Business and Reconciliation (92)

Current Reality

Business Council of Canada, the Canadian Chamber of Commerce, Conference Board of Canada, Canadian Council for Public-Private Partnerships (CCPPP) and numerous business associations have all made recommendations or commitments aligned with C2A 92. Very little follow-up activity though especially in response to the number of Indigenous protests across the country in relation to Free, Prior and Informed Consent, Duty to Consult, environmental impacts etc.

“85 percent of Canadian businesses are in no way engaged with Indigenous communities.” A new report commissioned by Indigenous Works and prepared by R.A. Malatest & Associates Ltd.

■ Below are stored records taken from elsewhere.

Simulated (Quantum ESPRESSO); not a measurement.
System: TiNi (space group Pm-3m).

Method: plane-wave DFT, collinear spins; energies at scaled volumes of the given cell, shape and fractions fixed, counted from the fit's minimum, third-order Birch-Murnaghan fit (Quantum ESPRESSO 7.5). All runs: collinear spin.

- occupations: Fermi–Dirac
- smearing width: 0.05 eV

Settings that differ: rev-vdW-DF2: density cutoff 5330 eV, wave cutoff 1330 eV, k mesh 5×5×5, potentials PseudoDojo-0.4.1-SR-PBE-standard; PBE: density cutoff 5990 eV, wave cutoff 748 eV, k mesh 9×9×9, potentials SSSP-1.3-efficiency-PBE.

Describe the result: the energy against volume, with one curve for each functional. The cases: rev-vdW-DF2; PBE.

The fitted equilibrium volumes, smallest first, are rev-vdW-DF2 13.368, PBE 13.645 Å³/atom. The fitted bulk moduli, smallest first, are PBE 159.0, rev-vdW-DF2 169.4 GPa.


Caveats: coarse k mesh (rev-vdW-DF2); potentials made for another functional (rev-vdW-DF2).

New research suggests that more than five in six Canadian businesses are completely disengaged with Canada’s indigenous peoples. The opportunity now is to view this metric as an incentive to partner with a committed and fast-growing community that has much to offer. By engaging with Indigenous communities, Canadian businesses can realize a host of important immediate and long-term benefits:

  • opportunities to expand into new markets
  • access to Canada’s fastest growing demographic and labour pool
  • enhanced corporate reputations in the eyes of Indigenous peoples and Canadians of all walks of life, and
  • more respectful and accommodating workplace cultures

The survey divides corporate Canada into four broad groups:

Disengaged Majority: have not prioritized engagement in any way
Engagement Novices: initial stages of understanding value of engagement
Relationship Developers: appreciate value of long-term partnerships
Committed Partners: demonstrate capacities to sustain partnerships and create positive outcomes

https://indigenousworks.ca/sites/ahrc/files/attachments/Creating%20Partnership%20Intersections%20-%20Growing%20Opportunities.pdf

Nov. 22, 2016: National Indigenous Economic Development Board – The report, Reconciliation: Growing Canada’s Economy by $27.7 Billion, demonstrates in hard numbers how keeping Indigenous Canadians out of the economy by under-investing in education, infrastructure and other services, has hit Canada’s bottom line. The report estimates that Canada’s GDP would grow by 1.5% or $27.7 billion per year if barriers preventing Indigenous Canadians from participating in the Canadian economy were removed.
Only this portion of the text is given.